In my lab we pre-register our hypotheses prior to running an experiment, and we also attempt to fully specify our exclusion criteria, coding practices for small categories and edge cases, etc. However, real-world data is frequently messy, corrupted, fraudulent, or clustered in ways we didn't anticipate. We also sometimes make mistakes and realize that our planned tests were either misaligned with our hypotheses, or impossible to run as specified. In these cases we have to make decisions about how to change our approach, but that leaves a lot of room for unintentional p-hacking.
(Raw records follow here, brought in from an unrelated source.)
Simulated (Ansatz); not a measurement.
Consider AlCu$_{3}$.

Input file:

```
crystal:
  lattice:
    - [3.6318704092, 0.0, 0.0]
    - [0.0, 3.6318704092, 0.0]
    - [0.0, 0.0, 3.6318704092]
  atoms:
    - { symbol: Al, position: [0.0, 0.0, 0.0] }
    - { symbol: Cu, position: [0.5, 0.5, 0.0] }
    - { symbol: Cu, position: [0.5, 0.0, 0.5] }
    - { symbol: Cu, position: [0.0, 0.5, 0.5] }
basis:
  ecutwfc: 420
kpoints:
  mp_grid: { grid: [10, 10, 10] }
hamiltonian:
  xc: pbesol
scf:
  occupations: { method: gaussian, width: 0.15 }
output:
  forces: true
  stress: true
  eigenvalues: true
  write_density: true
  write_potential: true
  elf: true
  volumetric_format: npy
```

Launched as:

Recently a colleague suggested that we could use a split-sample approach similar to the process to avoid overfitting a model: Do all the data processing and analysis on a relatively small subset of our sample, making any judgement calls or changes that we need to. Then, run the code unchanged on the full sample. That way even if we did make biased decisions, they . Can anyone point to any literature on the validity of this approach or guidelines for doing it?
Edits: To be clear, I'm not talking about using a split sample to choose among different models based on their performance. I'm talking about decisions on how to clean data or discover outright errors in the way we planned our model -- eg, a certain parameter is not estimable because two predictors are aliased or highly correlated in ways we didn't realize ahead of time.
Also, this wouldn't be a replacement for other good practices, such as thinking as hard as possible before pre-registering, making data processing decisions before looking at any outcomes, and checking our decisions with outside experts. It would just be an additional layer of safety.
--
* Since this is a more qualitative approach than standard model training it's not obvious to me that we need to exclude the "training" data from our final analysis and use only on the "test" data, but I'm open to learning more.